Saturday, January 18, 2025

The Troublemaker

“Here, Miss, you look like you're in a hurry,” said the small, neatly dressed Negro man as he moved with a gracious gesture of his hat to let me take his place in the long line at the DMV office in Tallahassee, where I was jn school at Florida State. 


“Thank you, but you were here first. I'm not in that big a hurry,” I said. My reply was simply a product of the fairness I'd been taught since childhood. However, in that year of 1944, I knew it was customary for black people to allow white people to go first...whether entering a building, standing in line, or taking a seat on a bus. 

My response caused people ahead of us to turn their heads to look at me with a mixture of curiosity and annoyance. The black man had a momentary look of bewilderment. Then, he moved back quickly and decisively, keenly aware that people in the line were watching and listening.


I might have let the situation alone, except for what followed. Soon after I acquiesced and took the man's place in line, a white man walked in dressed in customary lightweight summer suit, white shirt and tie. Again, the black man moved back. To this the white man said condescendingly, "Why, thank you, Uncle."
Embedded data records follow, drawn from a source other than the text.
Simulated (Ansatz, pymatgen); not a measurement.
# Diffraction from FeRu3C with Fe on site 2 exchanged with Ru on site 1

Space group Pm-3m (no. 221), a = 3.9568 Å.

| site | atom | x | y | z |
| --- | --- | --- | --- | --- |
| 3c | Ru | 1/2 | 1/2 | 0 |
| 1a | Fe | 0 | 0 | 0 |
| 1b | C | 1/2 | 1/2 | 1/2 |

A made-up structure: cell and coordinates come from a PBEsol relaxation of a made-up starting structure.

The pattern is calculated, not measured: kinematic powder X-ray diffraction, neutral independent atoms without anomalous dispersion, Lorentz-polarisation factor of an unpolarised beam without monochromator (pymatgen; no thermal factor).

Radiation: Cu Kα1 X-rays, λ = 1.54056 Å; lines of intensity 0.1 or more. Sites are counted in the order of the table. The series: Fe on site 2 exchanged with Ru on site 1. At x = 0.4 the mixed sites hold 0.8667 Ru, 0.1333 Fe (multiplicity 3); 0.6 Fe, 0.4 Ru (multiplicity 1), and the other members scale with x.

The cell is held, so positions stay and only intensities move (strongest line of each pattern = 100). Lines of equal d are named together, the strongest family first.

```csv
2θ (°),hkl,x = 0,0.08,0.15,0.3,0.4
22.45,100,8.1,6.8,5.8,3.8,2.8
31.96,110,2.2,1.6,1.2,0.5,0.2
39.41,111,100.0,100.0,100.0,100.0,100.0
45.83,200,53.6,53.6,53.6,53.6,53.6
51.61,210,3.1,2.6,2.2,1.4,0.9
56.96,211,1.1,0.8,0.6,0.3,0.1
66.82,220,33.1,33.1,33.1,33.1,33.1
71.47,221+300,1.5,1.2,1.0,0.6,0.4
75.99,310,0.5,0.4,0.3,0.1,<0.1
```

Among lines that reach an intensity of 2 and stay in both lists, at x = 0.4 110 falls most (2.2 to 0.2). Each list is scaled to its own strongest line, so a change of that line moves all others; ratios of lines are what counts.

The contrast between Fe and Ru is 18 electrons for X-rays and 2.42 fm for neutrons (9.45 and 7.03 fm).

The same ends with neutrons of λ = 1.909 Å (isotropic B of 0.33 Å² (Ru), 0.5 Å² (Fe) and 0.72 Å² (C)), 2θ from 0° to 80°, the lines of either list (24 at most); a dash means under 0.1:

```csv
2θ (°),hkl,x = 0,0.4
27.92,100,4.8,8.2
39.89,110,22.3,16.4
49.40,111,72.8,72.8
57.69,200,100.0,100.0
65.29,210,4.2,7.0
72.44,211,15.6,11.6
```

Just the sound of that patronizing "Uncle" to a perfect stranger riled me. When the black man answered, "You're welcome, sir," I bristled even more. Realizing the crowd's leanings, I likely would have kept quiet, except that in a few minutes a large red-faced, red-necked man in overalls came in, obviously from working in the hot sun on some nearby farm.

When the black man again moved back to let this man in, I couldn't contain my feelings. Impulsively, I turned around and said to the black man, “If you keep moving back to let other people in line, you'll never get your license."

With that, the man in overalls said in a loud voice. "Young lady, I reckon you're from up North and don't know how we do things down here. Someone snickered.

I replied, with the furious indignation of Southerners accused of being Outsiders, to tell him that my pioneer ancestors had lived in this land for generations and L, as a Southerner, had every right to speak up.

Everyone was very quiet, observing this little drama, when the man in the suit decided to try and soothe the situation, caught as he was between an obvious upstart and the man in overalls.

Said the suited man to the farmer, "Well, I'm sure this young lady didn't mean to offend you. She's likely a student out at the college.’ Then with a nervous laugh, he added, "You know how they are," as if I were not even present.

The black man quietly left the scene, while I silently fumed at the unfair situation and the galling pretensions of these men. Perhaps seeing in me a threat to his previously unquestioned right to treat people with skin color as inferiors, the farmer began a tirade about Yankee troublemakers (pretending they were Southerners), uppity niggers and college girls...none of whom knew their place."

The crowd was enjoying this and waiting to see what I'd do next. What I really wanted to do was to strike him, but common sense and years of conditioning to "act like a lady" made this unthinkable. I looked about and did not see one friendly face.

With all the confidence I could muster, I moved out of line, looked directly at the now very agitated man in overalls and rapidly fired at him a speech citing my credentials: "My father was Malcolm A. Morrison of De Funiak Springs in Walton County, His father, Malcolm M. Morrison, owned large parcels of land in Walton and some that is today Holmes County. My great-grandfather, John Morrison, moved from North Carolina to Florida in territorial days and was one of the delegates to the Florida Secession Convention of 1861. All were opposed to slavery and to injustice, as am I, But, the Bible warns, ‘Cast not your pearls before swine lest they trample and send you’, so I don't think I will waste my time further."

While his mouth literally dropped open, too surprised to answer, I walked very, very swiftly down the hall and once out the door, I ran. I needed to work off the anger still churning inside me.

At the corner bus stop sitting on a bench marked "colored" was the Negro man. He looked up warily as I approached. Feeling I had to say something about the situation, but knowing I had only caused trouble, I just said, ‘Tm sorry.”

"That's all right, Miss," he replied as he stood up in a tired effort, his shoulders drooping. "You meant well. I'll come back tomorrow." Then, with his eyes scanning the skies, he said, "Looks like it's fixin’ to rain."

"Yes, it does," I replied. "I guess I'd better be getting back to school."